When working to set yourself up for a salary increase, it is important to provide evidence for your employer which can back up your claims about what you can and already do. When possible, use actual examples of what you have done, how well you did it, what you achieved, and how this relates to the requirements of your current job or a promotion you might be seeking. The STAR model below can help you with this.
What is the STAR model?
The STAR model is one way of presenting information against what the job requires. For each criterion, think about the following and use these points to form sentences:
- Situation – Set the context by describing the circumstance(s) where you used your skills or qualities and gained the experience. (I was a manager in ABC…)
- Task – What was your role? (I was managing a project…)
- Action/Employment – What did you do and how did you do it? (I secure the required resources to implement the project plan…)
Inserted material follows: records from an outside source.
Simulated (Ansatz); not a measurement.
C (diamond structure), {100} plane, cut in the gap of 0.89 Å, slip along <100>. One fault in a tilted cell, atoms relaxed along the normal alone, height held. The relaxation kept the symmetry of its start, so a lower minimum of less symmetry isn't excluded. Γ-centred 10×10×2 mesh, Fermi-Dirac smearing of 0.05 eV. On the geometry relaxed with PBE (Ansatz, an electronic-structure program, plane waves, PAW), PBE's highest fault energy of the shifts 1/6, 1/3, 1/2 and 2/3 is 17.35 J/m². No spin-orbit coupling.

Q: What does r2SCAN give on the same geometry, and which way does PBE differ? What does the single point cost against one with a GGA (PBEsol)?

- Results – What did you achieve? What was the end result, and how does it relate to the job you are applying for? (The project was launched on time and within budget. Feedback was consistently excellent. Received divisional achievement award for project management…)
Be specific and describe exactly what you did, including the outcome.
More ways to set yourself up for that salary increase
The following suggestions are more great ways to prove yourself valuable at work. Keep these specific tips in mind, and try some out.
Ask this question: “Could a temp do what I am doing and keep the boss happy?” If the answer is “yes” or even “maybe,” you might need to step up your game. Remember that no one is indispensable; it’s just to what degree are you harder to replace.
Proactively go to your manager with tangible ideas and results. Constantly show initiative and that you are a valuable member of his/her team. Your ideas should be measurable. For example, give ideas that could save money for your employer; i.e. how the company could be saving over $50,000 annually in IT with almost zero effort!
When given problems, get back to your manager within 24 hours or as soon as practicable. Give practical solutions and say, “Here are our options, here’s the risk with each option, and here’s what I recommend and why I recommend this.”
Command respect by asking questions rather than making demands. Seek first to understand.
Know that it’s okay not to know everything, but that it’s equally important to be resourceful.
Constantly develop your emotional quotient and be human in your dealings with people. Try to speak to them rather than just emailing people. It’s about human interactions.
Ask: “What makes [your boss] successful and how can you align yourself with that?” It’s called ‘managing up’ and it’s about figuring out how you can make your boss look good to his or her boss. Focus on delivering those priorities. Be prepared to push back and tell your manager when he or she is wrong. Never be disrespectful. Always firmly stand your ground when you feel that you are right. Always be flexible and change your approach to suit the circumstances in order to achieve a positive win-win outcome for everyone.
Ask your manager whether you’re adding enough value to the organization. You don’t have to wait for your next performance review. While you’re discussing some other project, you can say, “By the way, I want to make sure that I’m really providing the most value-added work that I can. I know you have a lot on your plate; are there any areas that I could work on, on my time, that would help make your job easier?”
Always complete your assignments well before the agreed deadline. Your manager must have the trust that you will go the extra mile and complete all assigned work on time or early. If you have questions or concerns, you must go to your manager well before the set deadline. Pass this deadline, you are “dead.” Never give reasons or excuses for non-delivery after the set deadline because, at that point, you are already “dead.”
Be astoundingly well-rounded and constantly improve yourself. Invest in your education and knowledge. Read different books and materials. Keep up with the latest news and industry updates. Acquire skills and knowledge that will be practical in the workplace and for your work.
Always see the big picture and strategic patterns across the organization instead of being limited to just what’s happening in your own department. Be a strategic and futuristic thinker.
Be adaptive and flexible to changes around you. Your job description might change as the organization evolves. Embrace that change is the new norm.
Avoid using words like: “I can’t,” “It’s not my job,” “No,” and “I hope.”